All In was looked at as a one-off show by many spectators. But those who regularly follow Being The Elite on YouTube saw the culmination of years of hard work.
In a new article by Mike Piellucci of The Ringer, those who appeared at All In and have been part of Being The Elite discussed how YouTube has boosted Independent wrestling.
“The power behind that show, if you just look at us and how our careers have grown even in the last few months … it’s up there, if not the biggest thing I’ve ever even done in my wrestling career,” said SCU member Scorpio Sky.
Sky wrestled on the Zero Hour pre-show, teaming with Kazarian to take on ROH Tag Team Champions The Briscoes.
Marty Scurll, a series regular who joined the Bullet Club in 2017, has been one of the biggest beneficiaries of the show. His burgeoning pop career has turned into a storyline that like to Elite Karaoke being part of All In weekend.
“I’ve had, many times, people [approach me and] say, ‘I’m a big fan of you. I’ve never seen you wrestle before. Just seeing you on this show,’” commented Scurll.
The backstory behind Scurll joining the Bullet Club was one of the first storylines fans saw play out on the show.
The National Wrestling Alliance was revitalized last year with the debut of the Ten Pounds of Gold YouTube series. The show debuted by introducing the world to Tim Storm, the 52-year-old NWA World Heavyweight Champion who was a school teacher by day and wrestler by night.

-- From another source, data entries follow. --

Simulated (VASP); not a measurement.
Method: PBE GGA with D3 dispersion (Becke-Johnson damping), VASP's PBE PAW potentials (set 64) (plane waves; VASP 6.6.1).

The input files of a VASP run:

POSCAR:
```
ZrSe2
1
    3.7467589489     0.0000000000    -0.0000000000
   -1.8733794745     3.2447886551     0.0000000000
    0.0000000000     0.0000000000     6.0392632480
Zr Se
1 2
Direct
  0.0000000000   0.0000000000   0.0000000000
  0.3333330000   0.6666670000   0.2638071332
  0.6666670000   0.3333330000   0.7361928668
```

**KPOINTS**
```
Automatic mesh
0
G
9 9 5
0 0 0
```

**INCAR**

”It’s all part of this revolution that you don’t need to have a billion-dollar company behind you, if you want to do it. You have to understand what an audience wants. It’s not money. They will support you to the end of the fucking earth if they believe in your message," said NWA vice president David Lagana.
Lagana has been instrumental in the putting together Ten Pounds of Gold and bringing the NWA back to prominence.
Being The Elite currently has 240,291 subscribers on YouTube. The NWA has 49,030 subscribers.